Tag Archives: Ellen Barkin

MY MOVIE SHELF: Ocean’s Thirteen

movie shelf

The Task: Watch and write about every movie on my shelf, in order (Blu-rays are sorted after DVDs), by June 10, 2015.  Remaining movies: 178  Days to go: 181

Movie #199:  Ocean’s Thirteen

It drives my husband crazy that I own Ocean’s Eleven and Ocean’s Thirteen but not Ocean’s Twelve, but the only reason I own Ocean’s Thirteen is to get the horrible taste of Ocean’s Twelve out of my mouth and do the best I can to forget it ever existed. That’s the God’s honest truth.

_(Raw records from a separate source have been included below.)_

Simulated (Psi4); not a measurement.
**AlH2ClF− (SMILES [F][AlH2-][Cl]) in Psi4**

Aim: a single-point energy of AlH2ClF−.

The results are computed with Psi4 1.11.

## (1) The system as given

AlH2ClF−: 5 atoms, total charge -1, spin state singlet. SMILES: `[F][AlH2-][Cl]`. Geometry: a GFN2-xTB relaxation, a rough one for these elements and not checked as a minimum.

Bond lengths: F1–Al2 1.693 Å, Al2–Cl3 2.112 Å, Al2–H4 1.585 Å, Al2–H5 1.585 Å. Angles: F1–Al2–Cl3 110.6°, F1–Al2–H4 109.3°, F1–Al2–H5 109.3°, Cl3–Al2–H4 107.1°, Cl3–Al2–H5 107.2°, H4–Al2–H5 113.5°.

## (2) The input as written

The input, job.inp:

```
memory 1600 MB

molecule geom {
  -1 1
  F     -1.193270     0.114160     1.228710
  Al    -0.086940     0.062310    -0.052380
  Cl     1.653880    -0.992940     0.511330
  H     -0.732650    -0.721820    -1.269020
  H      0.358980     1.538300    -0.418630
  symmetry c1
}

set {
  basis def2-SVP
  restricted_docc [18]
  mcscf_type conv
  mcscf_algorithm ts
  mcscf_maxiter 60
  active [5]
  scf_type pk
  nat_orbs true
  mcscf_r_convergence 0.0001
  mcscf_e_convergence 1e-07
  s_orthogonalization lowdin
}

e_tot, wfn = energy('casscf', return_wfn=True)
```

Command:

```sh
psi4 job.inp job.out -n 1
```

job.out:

In this one, the crew is once again scattered to the four winds, but they return to Vegas when Reuben (Elliott Gould) is double-crossed out of ownership of a brand new, hot casino on the strip by hotel mogul Willy Bank (Al Pacino, only slightly less a mockery of himself than he was in Godfather III). Bank is a ruthless businessman and an egomaniac. He prides himself on having the hottest, best hotels in all the land, on getting the 5-Diamond award for each one, and for buying an exquisite diamond necklace — which are all in a tower display in his suite — each time he gets that praise. And of course, he’s obsessed with money and power. In order to avenge Reuben, Danny (George Clooney) and his crew — Rusty (Brad Pitt), Basher (Don Cheadle), Virgil (Casey Affleck), Turk (Scott Caan), Yen (Shaobo Qin), Frank (Bernie Mac), Livingston (Eddie Jemison), Saul (Carl Reiner) and Linus (Matt Damon) — work out a way to strip Bank of all of that.

This movie is structured differently than the first, in that it’s more upfront about the cons. It doesn’t try to hide the plan from the audience, as much as reveal step by step how they’re going to dismantle Bank’s casino on opening night by having it pay out millions to everyone on the floor. In addition, since status and reputation are so important to Bank, they have Saul act as the hotel’s reviewer so Bank and his assistant Abigail Sponder (Ellen Barkin) are inclined to give him special treatment, while Danny’s crew secretly sabotage the real reviewer’s stay. (Poor David Paymer, who plays the real reviewer, gets no love his entire stay, but he does win big at the airport on his way home, so that’s something.)

Unfortunately, the team hits a financial snag and have to go through their old nemesis Terry Benedict (Andy Garcia, much more put together and less gross than he was in Godfather III) — a plot line that has a lot to do with what happened in Ocean’s Twelve, but let’s forget that ever happened — in order to bankroll this elaborate con. Terry has a condition: he wants Banks’s diamonds as well. Too bad they’re impossible to get.

There are still a few things Ocean’s Thirteen holds off on revealing, the con is pretty satisfying, and Matt Damon wears a ridiculous nose as part of his role in seducing Ms. Ponder (She’s a “cougar.” He read about the term in Maxim magazine.), so overall the film works for me. At least, it works a hell of a lot better than Ocean’s Twelve did.